On tribal integrity as ecclesial type: The Church Fathers, particularly Origen (Homilies on Judges), read the twelve tribes typologically as figures of the apostolic Church — twelve pillars of a single covenant community. The threat to Benjamin thus figures any schism or heresy that threatens to sever a member from the Body. The imperative "that a tribe not be blotted out" resonates with Christ's high-priestly prayer that his disciples be one (John 17:21) and with the Church's constant pastoral imperative to seek the lost.
On the absence of God: St. John Chrysostom observed that when human deliberation excludes prayer and divine consultation, the results are invariably disordered. The Council of Trent's teaching on the necessity of divine grace in moral decision-making (Session VI, Decree on Justification, ch. 1) finds a negative illustration here: unaided human reason, even in its best institutional form (the elders in assembly), produces tragic moral compromise.
This passage confronts the contemporary Catholic with a searching question: How often do we honour the letter of our commitments while violating their spirit — or conversely, invoke obligations as cover for what is actually moral cowardice? The elders cling to their oath not out of profound piety but because renegotiating it would require accountability and humility. Catholics today can be similarly tempted to hide behind rules, institutional processes, or "canonical technicalities" to avoid the harder work of genuine moral discernment.
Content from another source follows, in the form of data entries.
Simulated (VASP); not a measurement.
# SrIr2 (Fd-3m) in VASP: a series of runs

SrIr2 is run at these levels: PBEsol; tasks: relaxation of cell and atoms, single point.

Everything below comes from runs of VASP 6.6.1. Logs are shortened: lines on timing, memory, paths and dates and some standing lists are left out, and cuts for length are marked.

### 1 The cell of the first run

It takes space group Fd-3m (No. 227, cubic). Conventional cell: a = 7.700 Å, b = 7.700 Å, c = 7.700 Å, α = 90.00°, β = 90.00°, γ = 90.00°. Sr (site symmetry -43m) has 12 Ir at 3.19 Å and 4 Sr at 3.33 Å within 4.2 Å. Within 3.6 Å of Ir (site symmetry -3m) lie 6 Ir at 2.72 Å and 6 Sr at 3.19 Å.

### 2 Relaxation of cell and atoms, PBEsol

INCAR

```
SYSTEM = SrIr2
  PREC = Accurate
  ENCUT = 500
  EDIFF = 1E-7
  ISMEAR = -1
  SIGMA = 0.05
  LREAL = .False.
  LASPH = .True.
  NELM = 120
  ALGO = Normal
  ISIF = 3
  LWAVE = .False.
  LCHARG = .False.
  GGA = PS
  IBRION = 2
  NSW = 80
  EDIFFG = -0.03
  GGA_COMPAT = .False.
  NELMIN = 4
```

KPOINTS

More concretely, this passage is a warning about oaths and vows made in anger or under social pressure — whether in family conflicts, parish disputes, or broader community fractures. The Catechism's insistence that oaths must be taken "only in truth, in judgment, and in justice" (CCC 2154) demands that Catholics examine the motivations behind their solemn commitments. If a vow was made rashly, the proper Catholic response is not legalistic evasion but humble recourse to the Church's sacramental and pastoral guidance (cf. the role of the confessor in the dissolution of private vows).
Finally, this text calls Catholics to intercede and act for the preservation of unity — in the family, the parish, and the universal Church — even when repair seems legally complicated or socially costly.
Typological and Spiritual Senses The literal sense exposes a community trapped by its own words. The allegorical sense points forward to the problem of the Law itself: well-intentioned commands that, when observed legalistically without the spirit of mercy, produce death rather than life (cf. 2 Cor 3:6). The moral sense calls every believer to scrutinise not just the lawfulness of decisions but their conformity to charity and the whole counsel of God. The anagogical sense gestures toward the eschatological remnant theology — God's fidelity to preserve his people despite their failures — which finds its ultimate fulfilment in Christ, who preserves the Church even when her members are faithless (cf. 2 Tim 2:13).